Sunday, 21 February 2010

Saturday Nights

Every Saturday I came home from work, ate the warmed up meal that my family had eaten for lunch, and got ready for my Saturday night out. I went out every Saturday whether I had a boyfriend or not. Well, how was I going to get another one if I didn't go out? There was one time my father told me "You I can't go out wearing that." I couldn't see the problem so I'm glad I had a father who cared enough to put his foot down.

Someone in my town of Aylesbury was very enterprising and booked up-and-coming bands to play every other Saturday night at the Assembly Rooms and this event was called Friars. He would book the band before they were famous, so they were cheap, and by the time they played, they'd sometimes have their first record out and be on TV. It was very popular and I attended each fortnight. Whilst I was still too young to go, my brother went to see David Bowie. My mother was disgusted that my brother would want to go see a man who wore makeup. I remember seeing Wizard (a few times) and Mot the Hoople, but I can't remember the names of others although I think I saw the group that Brian Ferry was in (or was that Mot the Hoople?)

It was the sort of small town venue where, each time you went you saw many of the people you knew, so the times when I was boy-friendless, I would just go on my own. When I got to know some of the lads from the boys' school at our after-school ballroom dancing lessons, I would do some ballroom dancing with them at Friars for a laugh. I went out with a guy who created the posters for a while. They were hippy-like and very curly black and white line drawings and just the right style for the time. I don't know whether he got paid (he was still at school) but he got free tickets.

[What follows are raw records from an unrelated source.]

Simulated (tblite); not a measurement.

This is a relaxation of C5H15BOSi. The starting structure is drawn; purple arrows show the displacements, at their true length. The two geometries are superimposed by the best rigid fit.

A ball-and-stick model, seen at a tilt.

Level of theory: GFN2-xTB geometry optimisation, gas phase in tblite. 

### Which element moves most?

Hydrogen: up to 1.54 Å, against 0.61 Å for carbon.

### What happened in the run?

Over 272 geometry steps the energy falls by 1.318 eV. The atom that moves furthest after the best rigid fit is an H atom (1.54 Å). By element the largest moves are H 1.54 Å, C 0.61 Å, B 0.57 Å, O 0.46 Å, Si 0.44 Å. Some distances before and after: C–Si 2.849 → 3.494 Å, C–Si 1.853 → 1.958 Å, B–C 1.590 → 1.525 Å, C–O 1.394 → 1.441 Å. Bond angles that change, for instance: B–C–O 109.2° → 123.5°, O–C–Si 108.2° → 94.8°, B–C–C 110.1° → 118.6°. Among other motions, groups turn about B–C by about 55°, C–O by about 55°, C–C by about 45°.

The entrance fee was 50 pence and bus fare about 20p, so I didn't have much money to buy drinks. I would buy a drink called Bitter Lemon and that would last me all night, but I would ask people if I could taste their drinks, so I got quite merry. I would always have to leave before the end, because my last bus went at about 11:30 pm.

On the Saturdays when Friars wasn't on, the only places to go were the pubs or an occasional disco at the Methodist youth club. I have a feeling the actual youth club night was not a Saturday. I went there a few times.

One of the misfits I went around with at school sometimes, was called Heather. She was the ugliest girl I've ever seen, but she wasn't one of those people who were ugly on the outside but beautiful inside. No, she wasn't particularly nice there either. I was a little reticent to walk outside of school with her but I consoled myself with the thought that by contrast to her I must look lovely.

She went to the youth club and met up with Graham who went to the boy's school. He was the ugliest boy I'd ever seen and they started going out with each other. They were so happy together and I was glad she had found someone, if a little incredulous. They soon got engaged and I wonder what their children look like.

I enjoyed the discos. They were much more fun than going to a night-club because we knew many of the people there.

There were two pubs that I frequented in Aylesbury. One was the Bell. Like all the pubs around the market square, it was old with a black-and-white exterior and low beams inside. I enjoyed going to that place with a group of people but it wasn't a place I felt comfortable going to on my own because as well as us school kids there were older people. However, I felt very at home at the Dark Lantern. It wasn't as plush as the Bell as it had wooden benches and stone flagged floors, but the atmosphere was friendly. The barmaid was the mother of the boy who created the posters for Friars and so I was careful to stick to buying just bitter lemon drinks. Looking back I am amazed I liked the place because it was a centre for drug dealing and many of the people there were stoned. I was very exuberant at that time, and would dance (on my own, with no-one else dancing) to the music. I didn't feel shy. It was amazing that all the times I frequented that place, no-one ever approached me to sell me drugs. I was a little miffed that I couldn't put into practice saying 'No'.

I sometimes went to the Dark Lantern during lunchtimes. When someone in my group at school said they were going up to the library we would say. "Are you going to the library or the 'library'?" The 'library', of course, was the Dark Lantern.

Those were the happy Saturday nights, but there were a few unhappy ones as I recall. The ones when I didn't have a boyfriend but all the girls I knew did. The ones where I walked the streets, not the pavements, but the middle of the road, feeling self pity and fed up with being alone. Each Sunday morning my mother always asked how I had enjoyed myself and I snapped at her because of course I hadn't enjoyed myself at all and felt bad because I didn't want to admit t to her.

Going to sleep on Saturday night was usually painful. I mean physically painful, whether or not I'd had a good time. This was because on closing my eyes the residue from the cigarette smoke that was stuck to my eyeballs stung my eyelids. However sometimes I didn't notice because as soon as I sat on my bed I fell asleep and woke up a few hours later still in my clothes with dirty teeth. Today in Britain the pubs are all smoke free by law but I never go into them now.